The insured, Pech Fruits SL, contracted the services of the defendant carrier, Mosca Maritimo SL, for the transport of a consignment of 21 pallets of fresh broccoli, totalling 1,260 boxes (60 boxes per pallet). The defendant dealt with the road transport of the merchandise from its origin, Campo de Lorca, to Barcelona, and from there by sea to Salalah, Oman, where it was transferred to another ship to the final destination port of Hamad, Qatar. Upon arrival at its destination, the loss of the cargo was recorded: a bad smell, dry and yellow flowers, blackened stumps, etc. During the maritime transport, the temperature at which the cargo was kept was inadequate: although the bill of lading stated that it must be 1º C, the average temperature was registered as 2.5º C, then rose to a maximum of 8.5º C, and dropped to an average of 3º C until the day of delivery.
The plaintiff insurer claimed EUR 17,241.44, having paid out its insured.
Held: The plaintiff's claim is upheld in the amount of EUR 14,655.22.
Article 277 of Law 14/2014 on Maritime Navigation (the LNM) provides:
1. The carrier is responsible for any damage or loss of the cargo, as well as delay in its delivery, caused while it was in its custody, in accordance with the provisions set forth in this section, which will be applied mandatorily to all maritime transport contracts.

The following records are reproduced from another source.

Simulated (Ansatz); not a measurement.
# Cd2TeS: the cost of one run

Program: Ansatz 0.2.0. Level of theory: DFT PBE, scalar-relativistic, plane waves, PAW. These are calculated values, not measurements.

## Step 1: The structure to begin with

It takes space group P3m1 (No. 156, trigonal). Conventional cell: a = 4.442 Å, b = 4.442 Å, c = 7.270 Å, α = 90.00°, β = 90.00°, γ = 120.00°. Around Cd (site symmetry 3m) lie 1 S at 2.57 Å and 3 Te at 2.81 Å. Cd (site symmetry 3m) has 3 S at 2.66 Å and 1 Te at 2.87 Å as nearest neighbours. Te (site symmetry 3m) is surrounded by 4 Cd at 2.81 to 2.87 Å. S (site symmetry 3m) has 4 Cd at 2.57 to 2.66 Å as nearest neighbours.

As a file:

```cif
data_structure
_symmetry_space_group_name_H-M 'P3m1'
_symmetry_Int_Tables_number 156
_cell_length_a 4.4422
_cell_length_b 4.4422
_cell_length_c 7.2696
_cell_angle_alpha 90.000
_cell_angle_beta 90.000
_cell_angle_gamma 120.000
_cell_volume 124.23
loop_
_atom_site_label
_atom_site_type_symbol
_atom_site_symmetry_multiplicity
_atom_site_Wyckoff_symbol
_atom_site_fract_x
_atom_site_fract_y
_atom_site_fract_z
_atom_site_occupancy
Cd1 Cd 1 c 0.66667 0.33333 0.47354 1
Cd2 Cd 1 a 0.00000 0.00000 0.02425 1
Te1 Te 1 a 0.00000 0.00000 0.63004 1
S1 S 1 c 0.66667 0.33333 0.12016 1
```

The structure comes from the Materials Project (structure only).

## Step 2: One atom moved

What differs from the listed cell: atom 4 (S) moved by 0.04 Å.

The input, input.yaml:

Contractual clauses that directly or indirectly seek to mitigate or annul that responsibility to the detriment of the holder of the right to receive the goods shall have no effect. However, such clauses, when they are agreed in a charterparty and do not imply exoneration due to intent or gross negligence of the carrier, will have effect exclusively in the relations between the latter and the charterer, without being able to be raised in opposition, in any case, against a recipient who is a party other than the charterer.
2. Contracts for the maritime transport of goods, national or international, under the bill of lading regime and the responsibility of the carrier, shall be governed by the International Convention for the Unification of Certain Rules Regarding Bills of Lading, signed in Brussels on August 25th of 1924, the Protocols that modify it to which Spain is a State party, and this law.
For its part, art 278 of the LNM, when referring to the contractual carrier and the actual carrier, provides that 'the liability established in this section extends jointly and severally to both the person who agrees to carry out the transport and the person who actually does it with their own means'.
This case involves international multimodal transport, which involves moving goods from one country to another, using two or more modes of transport; in this case, land and sea legs are combined. In addition, a single cargo unit has been used with the merchandise inside, a container, from origin to final destination, passing from one mode of transport to another, but without any kind of rupture.
The multimodal transport contract between a shipper and an operator is embodied in a single multimodal transport document (here, a FIATA bill of lading) that is generally issued by a freight forwarder and covers the entire logistics chain and the different modes of transport used. For this reason, it will be the multimodal transport operator who issues the unified document of all the means and modes of transport used, assuming the responsibilities of the execution of the contract.
Article 68.1 of the Law 15/2019, of November 11, regulates multimodal transport in the following terms:
A multimodal contract of carriage will be governed by the regulations of each mode, as if the carrier and the shipper had entered into a different transport contract for each phase of the journey. Protests for losses, breakdowns or delays will be governed by the rules applicable to the mode of transport in which the delivery is made or must be made. When the phase of the journey in which the damage occurred cannot be determined, the responsibility of the carrier will be decided in accordance with the provisions of this law.
In this case, the plaintiff alleges that the loss of the cargo occurred during transport by sea.
From the tests carried out, it is proven that the loss of the cargo, the pallets with boxes of broccoli, occurred during maritime transport as the merchandise was kept at an inadequate temperature. It is not possible to accept the defendant's allegations that there were several contributing causes to the accident: poor stowage or packaging or poor humidity or ventilation conditions. These are mere assumptions without any supporting or probative element in this regard, unlike the cause of the temperature, which is clearly accredited.
Consequently, pursuant to art 277 of the LNM and related provisions, the responsibility for the loss of the cargo lies with the defendant, once it has been established that during maritime transport the temperature of the cargo was inadequate.